The right and duty of "the States" to interpose certainly does not mean the right of "a State" to nullify and set at nought. The States-less than the whole number-have a right to interpose, secured, as already shown, in the Constitution; and this, not only persuasively, but peremptorily; to compel the action they may desire; and it is demonstrable that it was this constitutional provision that the Virginia legislature had in mind, as a last resort. The resolutions do not speak anywhere of the right of a State, but use the plural number, States. Virginia exercises the right that pertains to a State-all the right that, in the premises, she pretends to-in passing the resolutions, declaring her views, and inviting the like action of her co-States. Instead, therefore, of the resolutions being identical with nullification (according to Calhoun), the two doctrines are not merely hostile, but exactly opposites; the sum of the Virginia doctrine being that it belongs to a State to take, as Virginia does in this instance, the initiative in impeaching any objectionable action of the Federal Government, and to ask her co-States to coöperate in procuring the repeal of a law, a change of policy, or an amendment of the Constitutionaccording as one or the other, or all, may be required to remedy. the evil complained of; whereas nullification claims that a single State may, of its own motion, nullify any act of the Federal Government it objects to, and stay its operation, until threefourths of all the States come to the aid of the national authority and reënact the nullified measure. One submits to the law till a majority repeal it, or a convention provides a constitutional remedy for it; the other undertakes to annul the law, and suspend its operation, so long as three-fourths of the States are not brought into active coöperation to declare it valid. The resolutions maintain the Government in all functions, only seeking to call into use the particular function of repeal or amendment; nullification would stop the functions of Government and arrest laws indefinitely; and is incapable of being brought to actual experiment, in a single instance, without a subversion of authority, or civil war. To this essential, radical, antagonistic degree do the Virginia resolutions and the doctrine of nullification differ, one from the other; and thus unjustly are the Virginia Republicans of 1798 accused of planting the seeds of dissolution-a "deadly poison," as Mr. Madison himself em

phatically calls the doctrine of nullification-in the institutions they had so labored to construct.
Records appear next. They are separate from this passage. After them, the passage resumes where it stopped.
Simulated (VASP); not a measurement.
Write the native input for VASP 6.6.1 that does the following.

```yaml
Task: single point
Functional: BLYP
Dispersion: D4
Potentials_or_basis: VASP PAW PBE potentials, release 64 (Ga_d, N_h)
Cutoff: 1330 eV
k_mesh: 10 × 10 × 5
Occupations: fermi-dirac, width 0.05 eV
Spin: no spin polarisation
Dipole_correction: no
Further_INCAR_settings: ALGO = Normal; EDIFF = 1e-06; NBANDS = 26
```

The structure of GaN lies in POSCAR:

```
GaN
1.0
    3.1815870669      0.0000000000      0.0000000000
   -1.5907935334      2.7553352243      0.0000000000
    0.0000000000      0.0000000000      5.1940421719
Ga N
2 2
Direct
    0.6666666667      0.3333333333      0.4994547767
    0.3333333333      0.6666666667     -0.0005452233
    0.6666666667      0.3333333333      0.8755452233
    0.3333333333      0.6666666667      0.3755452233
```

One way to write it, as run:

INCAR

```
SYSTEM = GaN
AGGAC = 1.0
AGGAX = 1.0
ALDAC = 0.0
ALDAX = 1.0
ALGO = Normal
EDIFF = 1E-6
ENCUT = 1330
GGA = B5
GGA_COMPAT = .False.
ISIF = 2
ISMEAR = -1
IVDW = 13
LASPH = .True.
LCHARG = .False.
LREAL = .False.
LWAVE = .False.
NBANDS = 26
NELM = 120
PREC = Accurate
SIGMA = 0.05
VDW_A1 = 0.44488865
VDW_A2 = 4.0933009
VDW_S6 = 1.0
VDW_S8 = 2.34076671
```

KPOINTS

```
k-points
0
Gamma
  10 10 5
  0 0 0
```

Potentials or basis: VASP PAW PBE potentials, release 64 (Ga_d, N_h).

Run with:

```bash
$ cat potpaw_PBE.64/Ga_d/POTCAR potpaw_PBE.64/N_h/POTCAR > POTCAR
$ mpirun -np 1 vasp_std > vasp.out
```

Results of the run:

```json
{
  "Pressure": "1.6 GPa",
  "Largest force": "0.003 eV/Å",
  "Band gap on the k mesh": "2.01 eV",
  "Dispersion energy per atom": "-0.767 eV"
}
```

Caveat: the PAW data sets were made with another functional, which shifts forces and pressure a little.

The theory of a "compact" between the States and the Federal Government, as expressed by Jefferson and Madison in the resolutions, was made a basis of the claim of the "Secessionists" of a later period, although they found more logical grounds in the theory of Calhoun that the "compact" was between the States themselves, and that the Federal Government was the result of the compact and not a party to it.

"Daniel Webster," says Prof. Alexander Johnston in his "American Political History," "ridiculed unsparingly the idea that the States could form a compact with another party which was only created by the compact and non-existent before it."

"Jefferson and his school would have looked upon forcible resistance by a single State to an oppressive Federal law as. . . revolutionary . . It was so stated in 1829-30 by Edward Livingston, the devoted adherent of Jefferson in 1798.

"In a constitutional point of view, this fundamental difference between the right of 'the States' in natural convention, and of a single State, proprio vigore,' to 'nullify' acts of Congress, and to interpret the Constitution, above and beyond the Federal judiciary, is the essential difference between the 'nullification' of Jefferson and that of Calhoun. The strongest evidence to the contrary is a sentence in Jefferson's original draft of the Kentucky resolutions. It is as follows: 'that every State has a natural right, in cases not within the compact, to nullify of their own authority all assumptions of power by others within their limits.' This was struck out in the final copy of the resolutions, but by whom is not known. Various explanations of this sentence have been offered, the most plausible being that the inexcusable sentence was due only to heat of composition, and was struck out by Jefferson on his realizing the full force of what he had written. On the one hand, this sentence has arrayed against it a great mass of contemporary testimony; on the other, if it is to stand as Jefferson's perfected theory, every atom of Calhoun's perfected theory finds in it a perfect antetype.

"It is also fair and proper, in this connection, to call the reader's special attention to a letter of December 24, 1825, 1"'Of its own force."

from Jefferson to Madison, which has never hitherto received the prominence which it deserves. It is on the subject of internal improvements. He regards opposition to the new system as 'desperate,' but proposes a new series of resolutions, to be passed by the Virginia legislature, as a protest against it. They are much like the Resolutions of 1798, but conclude by demanding an amendment to the Constitution to grant the doubtful power, and by promising for the State and imposing upon the citizens of the State an acquiescence in the acts 'which we have declared to be a usurpation' 'until the legislature shall otherwise and ultimately decide.""

A letter of Jefferson to Justice William Johnston, on June 12, 1823, gives in a nutshell the opinion of the author of the Kentucky resolutions upon the same point:

"The ultimate arbiter is the people of the Union, assembled by their deputies in convention, at the call of Congress, or of two-thirds of the States. Let them decide to which they mean to give an authority claimed by two of their organs [i. e., the Federal Government, or the States]."


The Hartford convention has already been referred to [in Vol. II, page 217] in connection with the Second War with Great Britain. It played, however, a far greater part in our civil and domestic politics than in our military and foreign concerns, dealing as it did with the questions of State and civic rights.

The Administration of James Madison, indeed, believing that the purpose of the convention of representatives from New England legislatures and conventions was nothing less than the dissolution of the Union, sent an army officer to Hartford to oversee its deliberations, and Congress (strongly Republican) requested the President to appoint a day for national fasting and prayer.

The convention deliberated in secret for three weeks, until January 5, 1815, when it adopted a report to the legislature and counties represented.